Arizona Restoration Remains Uncertain
Uncertainty continues to surround forest restoration efforts in Arizona: A key second contract for the U.S. Forest Service’s (FS) Four Forests Restoration Initiative (4FRI) has been delayed again; Arizona state election results will affect the state’s renewable energy policy that’s going to be a big part of any forest restoration effort; and while recently introduced legislation could make the 4FRI process easier, the federal government’s final budget proposal seeks to eliminate the Forest Service Collaborative Forest Landscape Restoration Program that funds 4FRI and 22 other stewardship projects across the country and shift its administration elsewhere in the Forest Service that also does restoration work to reduce duplication.
The 4FRI is a highly ambitious project seeking to actively treat more than 2 million acres that are at risk for wildfires across four Arizona national forests. The first 4FRI contract awarded in 2012 to treat 300,000 acres has underperformed, as the state faces major challenges, primarily the lack of timber harvesting, hauling and processing capacity to make such extensive forest work viable.

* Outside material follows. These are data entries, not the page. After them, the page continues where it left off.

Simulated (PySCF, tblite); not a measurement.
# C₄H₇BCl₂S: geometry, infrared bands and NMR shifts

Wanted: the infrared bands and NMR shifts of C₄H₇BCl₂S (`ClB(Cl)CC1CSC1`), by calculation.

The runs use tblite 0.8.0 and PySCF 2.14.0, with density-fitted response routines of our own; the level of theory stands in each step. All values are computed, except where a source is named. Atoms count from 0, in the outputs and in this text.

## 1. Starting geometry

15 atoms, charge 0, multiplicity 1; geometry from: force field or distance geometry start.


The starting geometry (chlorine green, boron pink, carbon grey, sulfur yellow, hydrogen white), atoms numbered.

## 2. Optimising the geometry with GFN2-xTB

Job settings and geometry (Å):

In September 2020, 4FRI officials again extended the deadline for 4FRI’s expansive Phase 2 contract, already delayed a year, due to a variety of issues, primarily questions and requested changes made by potential bidders. Billed as a precedent-shattering stewardship contract that covers 20 years and provides the huge volumes required to justify a major investment in infrastructure and timber processing capacity, Phase 2 seeks to treat more than 800,000 acres but has suffered several delays in awarding the contract.
An FS spokesman says the plan now is to award the Phase 2 contract in April 2021.
Meanwhile, election results from November show little support for a state mandate requiring utilities to purchase a certain amount of biomass-derived power that would help provide critical markets for the lower quality fiber coming off restoration projects. The Arizona Corporate Commission considers such proposals and voted down a similar mandate 3-2 last year. But once the newly elected commissioners are seated in January, only one commission member is on record supporting a biomass mandate.
Arizona’s only biomass power plant, the 28MW Novopower, can handle enough volume to support roughly 15,000 acres of thinning each year, but more capacity is needed, especially with Phase 2’s projected massive biomass volumes.
Novopower is negotiating new power purchase agreements with Arizona Public Service and the Salt River Project. According to Novopower President Brad Worsley, despite more competitive solar and wind power prices, utility executives understand the importance of forest treatment and he hopes to have power contracts renewed by mid 2021.
There’s also federal legislation introduced and supported by Arizona’s congressional delegation. The “Forest Health and Biomass Energy Act of 2020,” if passed, would set the table for Arizona to expand biomass power generation by, among other things, creating a fund to help subsidize biomass harvesting, collection and transportation, streamlining the FS bureaucracy in terms of identifying and defining sources—and also giving preferential treatment to facilities that have recently converted from coal burning.